Paul
Goble
Staunton, September 24 – Vladimir Putin
at a meeting with leaders of the systemic parties said that the USSR did not
have to fall apart but that it had done so as a result of mistaken policies of
the CPSU which opened a Pandora’s box of discussions about problems in the
history of the country and allowed nationalists and others to exploit the
situation.
At the same time, the Kremlin leader
insisted that he wasn’t trying to “settle accounts” with the current KPRF
because such actions invariably entail bad outcomes. He said he would leave it to historians to
sort out the facts of the case (rg.ru/2016/09/23/reg-cfo/putin-sssr-ne-nado-bylo-razvalivat.html).
And Putin argued that while the USSR
needed reforms, including “democratic” ones, the way in which the CPSU sought
to carry them out was responsible for the disintegration of the country, an
implicit suggestion that the Soviet Union could have survived well into the
future save for the party’s actions.
Putin has insisted for more than a
decade that the disintegration of the USSR was “the greatest geopolitical
tragedy of the 20th century” and has argued this year that Lenin
bore some responsibility for that outcome because the founder of the Soviet
state created the non-Russian republics which were given the right to secede.

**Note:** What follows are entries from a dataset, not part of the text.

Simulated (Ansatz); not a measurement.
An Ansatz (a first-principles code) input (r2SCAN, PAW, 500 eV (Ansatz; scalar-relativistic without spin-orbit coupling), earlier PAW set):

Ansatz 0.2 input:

But his comments yesterday suggest three
things. First, Putin clearly wants to put the blame on the Communist Party for
what happened in order to distract attention from the role of the KGB of which
he was an officer and other security agencies, many of which played an equally
fateful role concerning the end of the Soviet Union, as during the failed
putsch.
Second, while he may say that he isn’t
settling accounts with the communists, he clearly is and will be seen as such,
especially given recent reporting that the Kremlin leader wants to reduce the
number of political parties and simply Russia’s political landscape. (See windowoneurasia2.blogspot.com/2016/09/will-russia-soon-cease-to-have-president.html).
And third, Putin is unwilling to
recognize what many now have that a liberal Soviet Union would have been a
contradiction in terms because it was a country held together largely by force. Tragically from his point of view, the same
thing could be said about the Russian Federation – and consequently, he won’t
liberalize because he won’t risk its disintegration.